A note regarding some things you might be wondering about. All the above info
specified will be mentioned at the end (^Z, EOF) of this file, for those of
you who wonder about such things. For the rest of you (like me) who don't
really care what's what about a textfile, so long as it exists and is able to
be read clearly, let's get started.

                          .:The Official Beginning Part 1:.
                             :.What Is PHido PHreaks?.:

     PHido PHreaks (note the rather demandingly specific capitalization feat
attempted herein, which nobody except we should worry about) is a group of
people. These people have a few things in common, namely:

  1) They all own computers equipped with modems.
  2) They have a strong sense of adventure.
  3) With a very few noted exceptions, like Silver Ghost, they're very liberal.
  4) They all like to think they have a fantastic sense of humor and use it to
     devastating effect at times.
  5) There is no fifth reason, but I like five better than four.
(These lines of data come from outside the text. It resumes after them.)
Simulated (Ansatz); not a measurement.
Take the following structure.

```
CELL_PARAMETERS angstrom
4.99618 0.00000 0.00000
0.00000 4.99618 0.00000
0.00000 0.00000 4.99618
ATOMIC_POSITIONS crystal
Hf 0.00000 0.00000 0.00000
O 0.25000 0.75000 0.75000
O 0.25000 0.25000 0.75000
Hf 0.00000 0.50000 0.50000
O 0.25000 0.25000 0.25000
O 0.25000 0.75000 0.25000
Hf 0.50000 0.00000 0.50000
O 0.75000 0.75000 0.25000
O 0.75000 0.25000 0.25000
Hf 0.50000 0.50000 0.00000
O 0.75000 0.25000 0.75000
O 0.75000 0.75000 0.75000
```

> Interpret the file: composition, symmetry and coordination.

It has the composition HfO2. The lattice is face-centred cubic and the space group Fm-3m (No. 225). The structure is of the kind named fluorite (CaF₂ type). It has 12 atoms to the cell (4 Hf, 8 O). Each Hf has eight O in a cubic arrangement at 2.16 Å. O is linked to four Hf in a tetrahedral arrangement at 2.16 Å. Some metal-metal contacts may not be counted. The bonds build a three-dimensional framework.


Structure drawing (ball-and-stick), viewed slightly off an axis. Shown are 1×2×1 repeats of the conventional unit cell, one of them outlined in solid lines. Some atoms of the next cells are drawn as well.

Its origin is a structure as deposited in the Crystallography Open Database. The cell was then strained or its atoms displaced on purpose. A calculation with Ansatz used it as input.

     These people have banded together for some unknown reason. (Actually, there
IS a real reason, but I forgot it. Oh wait a minuet (no "SP?").
     Ah yes. Due to all these characteristics they have in common, they like to
sit down and use their creative juices in a constructive effort, commonly known
as "writing textfiles". Each one of said textfiles is unique in some strange
way, but only if you try to think along the same lines as the writers. Which can
make for some interesting side effects on the part of the reader.
     One of these effects is known as "thinking".
     We here at PH*2 (our own abbreviation; feel free to construct whatever kind
you choose as long as every known civilized being agrees on it) like to think
that our textfiles have made the world a better place. In a roundabout sort of
manner, of course. Our textfiles represent some of the best amateur talent in
the country (at least on this end of the distribution scale), and can, with a
little luck, reach many many people with different beliefs, values, and cultures
(no error! beliefs! really!) and make them all think of something heretofore
unknown. And THAT is what we're trying to accomplish.
     It's helped quite a bit to always remember than it's a hell of a lot of
fun, in addition.
     Who writes these files? You're about to find out.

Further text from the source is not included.